Everyone knows the first verse, with its evocation of “amber waves of grain” and “purple mountain majesties.” But how many have read — let alone sung — the entire song?

The full hymn is more than just a poetic appreciati­on of the country’s wonders of nature. It evokes the vitality of an ever-widening America, celebrates its storied past and — most important — evokes its limitless future potential.

It hails the pioneering forebears who beat “a thoroughfa­re of freedom . . . across the wilderness,” and pays tribute to the nation’s defenders in war, the brave “heroes . . . who more than self their country loved.”

More: It looks forward to a day when America’s “alabaster cities” finally will “gleam undimmed by human tears.”

The song has always stirred deep emotion. “I can’t read the lines without swallowing hard,” one early reader wrote Bates. Voices quavered as crowds solemnly sang the song outside the White House in 1941 after Pearl Harbor and, six decades later, at Ground Zero after 9/11.

In 1979, Pope John Paul II recited its fervent prayer — “America, America, God shed his grace on thee” — as he descended from his plane on his first trip to this country.

The many memorable recordings and renditions — from Ray Charles, Aretha Franklin, Willie Nelson, Mariah Carey and others — all share a moving simplicity, without the vocal acrobatics that too often accompany “The Star-spangled Banner.”

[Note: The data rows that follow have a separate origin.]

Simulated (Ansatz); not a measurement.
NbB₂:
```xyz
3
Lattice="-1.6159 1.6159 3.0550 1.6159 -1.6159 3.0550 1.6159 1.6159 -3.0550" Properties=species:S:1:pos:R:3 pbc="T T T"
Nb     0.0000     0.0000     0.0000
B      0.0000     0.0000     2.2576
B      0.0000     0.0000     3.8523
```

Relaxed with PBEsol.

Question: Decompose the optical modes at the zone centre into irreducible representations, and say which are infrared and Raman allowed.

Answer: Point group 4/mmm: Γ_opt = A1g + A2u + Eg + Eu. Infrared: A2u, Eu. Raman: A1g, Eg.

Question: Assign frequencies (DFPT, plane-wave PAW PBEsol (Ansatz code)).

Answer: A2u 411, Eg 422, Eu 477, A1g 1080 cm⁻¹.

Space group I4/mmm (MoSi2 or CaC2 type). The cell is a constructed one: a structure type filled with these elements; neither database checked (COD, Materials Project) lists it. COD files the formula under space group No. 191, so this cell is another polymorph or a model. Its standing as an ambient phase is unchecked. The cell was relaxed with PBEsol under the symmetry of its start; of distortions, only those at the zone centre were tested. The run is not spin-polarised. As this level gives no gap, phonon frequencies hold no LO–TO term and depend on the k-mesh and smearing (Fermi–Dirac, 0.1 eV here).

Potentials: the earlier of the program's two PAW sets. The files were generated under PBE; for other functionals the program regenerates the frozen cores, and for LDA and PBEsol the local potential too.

The music plays a large part in the song’s mystique. Samuel Howe, a church organist, composed it during an 1882 ferry ride from Coney Island to his home in Newark — for an entirely different hymn. It was attached to Bates’ words in 1904 after his death.

Today’s certainly the day to fully appreciate this magnificen­t tribute to America and all that it represents. Have a glorious Fourth!